UNION boss Bob Crow has targeted North East rock concerts worth more than £7m as he takes Metro drivers out on strike.
The RMT said it has been left with no option but to go ahead with strike action on June 7 and 21, the dates of Sunderland’s Stadium of Light concerts for Coldplay and Bruce Springsteen.
While concert organisers at Sunderland AFC have said there is no prospect of the events not going ahead, warnings have been sounded about the wider impact of the RMT targeting the North East economy.
RMT Metro drivers earning average annual wages of around £37,000, including overtime, voted to reject a pay offer of 1.3%.
Rail bosses say the union was offered a further payment for lowered paid staff to increase their salaries but this was also rejected.
Last night the RMT said it would be writing to American singer Bruce Springsteen asking him to support their action, and to show the same solidarity he famously showed towards striking miners.

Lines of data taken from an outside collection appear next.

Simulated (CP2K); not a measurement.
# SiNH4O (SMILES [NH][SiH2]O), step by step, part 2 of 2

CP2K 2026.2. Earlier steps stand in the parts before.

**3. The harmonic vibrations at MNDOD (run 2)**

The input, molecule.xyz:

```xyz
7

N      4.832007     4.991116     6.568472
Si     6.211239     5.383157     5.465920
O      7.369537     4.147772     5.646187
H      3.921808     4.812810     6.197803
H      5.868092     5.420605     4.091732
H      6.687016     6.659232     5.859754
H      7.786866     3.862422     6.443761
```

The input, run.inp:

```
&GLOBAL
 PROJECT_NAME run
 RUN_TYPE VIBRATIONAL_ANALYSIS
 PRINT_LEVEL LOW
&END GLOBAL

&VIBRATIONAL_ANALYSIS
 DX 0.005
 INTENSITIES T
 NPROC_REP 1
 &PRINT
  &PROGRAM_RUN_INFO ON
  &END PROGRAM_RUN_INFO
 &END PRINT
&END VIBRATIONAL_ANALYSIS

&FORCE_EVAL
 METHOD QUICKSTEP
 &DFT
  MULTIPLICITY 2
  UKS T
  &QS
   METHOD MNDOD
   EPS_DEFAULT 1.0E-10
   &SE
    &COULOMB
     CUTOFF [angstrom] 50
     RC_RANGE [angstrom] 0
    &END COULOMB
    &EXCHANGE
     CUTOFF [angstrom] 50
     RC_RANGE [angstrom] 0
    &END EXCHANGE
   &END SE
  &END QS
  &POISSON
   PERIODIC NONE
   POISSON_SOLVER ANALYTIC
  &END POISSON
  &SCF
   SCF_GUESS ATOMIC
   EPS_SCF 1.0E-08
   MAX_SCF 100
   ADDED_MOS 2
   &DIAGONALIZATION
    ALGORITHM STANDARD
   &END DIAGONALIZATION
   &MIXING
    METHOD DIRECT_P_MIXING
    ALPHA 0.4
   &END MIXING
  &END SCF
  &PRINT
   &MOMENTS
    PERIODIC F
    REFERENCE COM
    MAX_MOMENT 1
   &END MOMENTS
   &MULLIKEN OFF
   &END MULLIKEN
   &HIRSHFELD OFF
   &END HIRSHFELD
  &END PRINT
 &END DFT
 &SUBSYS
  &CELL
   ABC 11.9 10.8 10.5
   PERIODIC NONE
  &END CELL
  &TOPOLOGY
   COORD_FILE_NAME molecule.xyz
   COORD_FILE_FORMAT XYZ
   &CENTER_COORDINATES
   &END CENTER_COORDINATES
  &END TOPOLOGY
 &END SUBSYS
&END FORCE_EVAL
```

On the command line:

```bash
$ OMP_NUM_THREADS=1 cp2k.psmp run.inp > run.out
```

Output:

Cleaners on the Metro system will also be going on strike with a 48-hour walk-out starting at 10.30pm on Sunday June 10. Cleaners are also unhappy about the sacking of a colleague.
RMT general secretary Bob Crow said: “In the face of the insulting pay offer of 1.3% offer for DB Regio, the attempt to impose poverty pay on the cleaners and the outrageous attack on one of our members we have had no option but to take action in defence of standards of living in a climate free from victimisation.”
He added: “RMT cleaners have shown that they will not put up with victimisation and bullying and poverty pay and the DB Regio members have given a resounding no to attacks on pay and conditions, they have delivered the strongest possible mandate for action in three separate ballots and we know that the action announced today will prove to be rock solid.”
Three different ballots for strike action among cleaners and drivers produced support of between 70% and 100%, with all the Metro drivers thought to be in the RMT union.
North East RMT coordinator Micky Thompson last night blamed the strike action on both rail operator DB Tyne and Wear and Nexus, the council-backed group which owns the railway.
Mr Thompson added: “We don’t want anyone to cause disruption but we have workers who deserve a just wage.
“We saw the concerts coming up and they fell into our hands, we are not going to turn down the chance to strengthen our hand, but we do not want to be in this situation, and DB and Nexus, who have came to this very late, can still avoid this by making a proper and realistic offer to us. 1.3% is less than inflation, it is a de facto pay cut and we are not prepared to sit back and let that happen.”
Last night many of the region’s Labour politicians were reluctant to condemn strike action even though it threatens to undermine major summer events. The Journal contacted the office of David Miliband, who sits on Sunderland AFC’s board, to see if the MP supported strike action but a comment was not provided. The constituency office said the MP is currently out of the country.
Strike talks have however been called for by the North East Chamber of Commerce.
Head of policy Ross Smith, said: “The concerts at Sunderland’s Stadium of Light provide a showcase for the region and bring in millions to the North East economy.
“To even consider strike action on days where the region will be packed with visitors reliant on public transport – not to mention the people who use the service every day – is both irresponsible and counter-productive.
“Hopefully common sense will prevail and industrial action will be avoided.”